Monday, September 13, 2010

Economics: The Dismal Science

I was listening to an NPR program the other day and they were interviewing a man who had just written a book on what he called “the upside to irrationality.” Odd, I thought. Well, maybe not, if you’re an economist. I have always had a rather dim view of economists, and the field of economics. I think of economics as a kind of dumb science, by which I mean, not really a science at all. Economics seems to be an adjunct to mathematics, or maybe statistics, in which some math is applied to last year’s economic performance in an attempt to explain it. Kind of like a weatherman trying to explain last year’s weather.


But I digress.

This fellow, an economist from a prominent university, was explaining his view that the term “rational” means a strictly cost-benefit calculation related to achieving something one wants. In his view, including other factors, like potentially unpleasant side-effects that might affect other people, would be “irrational.” This rather odd definition of the term “rational” derives from, apparently, the field of micro-economics, in which they adopt strict cost-benefit modeling approaches that ignore what they refer to as “externalities.” So, if I want to produce power, I would calculate the varying ways of producing that power and arrive at the least expensive way, regardless of the effects that method might have of, say polluting the environment. To include such “irrationalities” would be, in his view “irrational” (see BP Oil).

Now, to be fair, the man wasn’t really arguing that we should all operate in this strictly “rational” manner, ignoring the effects on our fellow man of our actions. But, the longer he spoke, the more I realized that he was in fact describing much of American business, especially big business (or “bidness”, depending on how close to Texas you live).
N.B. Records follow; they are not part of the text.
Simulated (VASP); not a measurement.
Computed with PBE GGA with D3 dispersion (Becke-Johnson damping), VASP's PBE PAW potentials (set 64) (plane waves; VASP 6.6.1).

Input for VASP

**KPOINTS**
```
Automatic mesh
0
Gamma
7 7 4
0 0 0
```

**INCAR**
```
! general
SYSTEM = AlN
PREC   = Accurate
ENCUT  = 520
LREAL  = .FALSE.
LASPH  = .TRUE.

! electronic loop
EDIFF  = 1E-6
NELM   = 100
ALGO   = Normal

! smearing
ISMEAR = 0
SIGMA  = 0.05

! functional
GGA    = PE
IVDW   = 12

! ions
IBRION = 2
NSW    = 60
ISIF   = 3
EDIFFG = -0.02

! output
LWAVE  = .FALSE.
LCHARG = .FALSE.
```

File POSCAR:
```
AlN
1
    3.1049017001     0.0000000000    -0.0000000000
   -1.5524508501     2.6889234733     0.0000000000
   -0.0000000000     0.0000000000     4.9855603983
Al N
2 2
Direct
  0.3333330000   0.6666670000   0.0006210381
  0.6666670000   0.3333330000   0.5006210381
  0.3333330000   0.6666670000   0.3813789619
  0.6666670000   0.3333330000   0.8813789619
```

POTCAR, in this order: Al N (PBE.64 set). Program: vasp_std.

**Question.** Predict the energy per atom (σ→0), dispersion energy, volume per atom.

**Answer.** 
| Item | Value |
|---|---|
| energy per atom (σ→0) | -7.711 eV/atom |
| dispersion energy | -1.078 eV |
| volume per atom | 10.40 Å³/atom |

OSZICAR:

Now, if we examine the term “rational” as just a word, it seems to mean, “sensible”, or “agreeable to reason”, or even, “sound judgment”, or “good sense.” See, it has nothing to do with the economist’s sense of the word.

Now, what does this have to do with anything? Well, it occurs to me that American business people have been and perhaps still are being trained in schools of business, or economics, to explicitly ignore the ethical dimension of business decision-making. It seems almost as though “business ethics” is another of those infamous oxymorons, like military intelligence. Maybe, if economists would refrain from corrupting the English language with perverse definitions that lead directly to ethically corrupt decisions and decision theories, the world might be a better, safer place in which the rest of us might live. It might also prevent idiocies like the Great Depression of the 1930s, and the Great Depression II of the 2010’s.

Just a thought.

And on yet another planet, the Tea Partiers, after yelling that our President ought be impeached, are arguing that they have figured out the way to achieve Great Depression III—just elect them and they will assure its happening.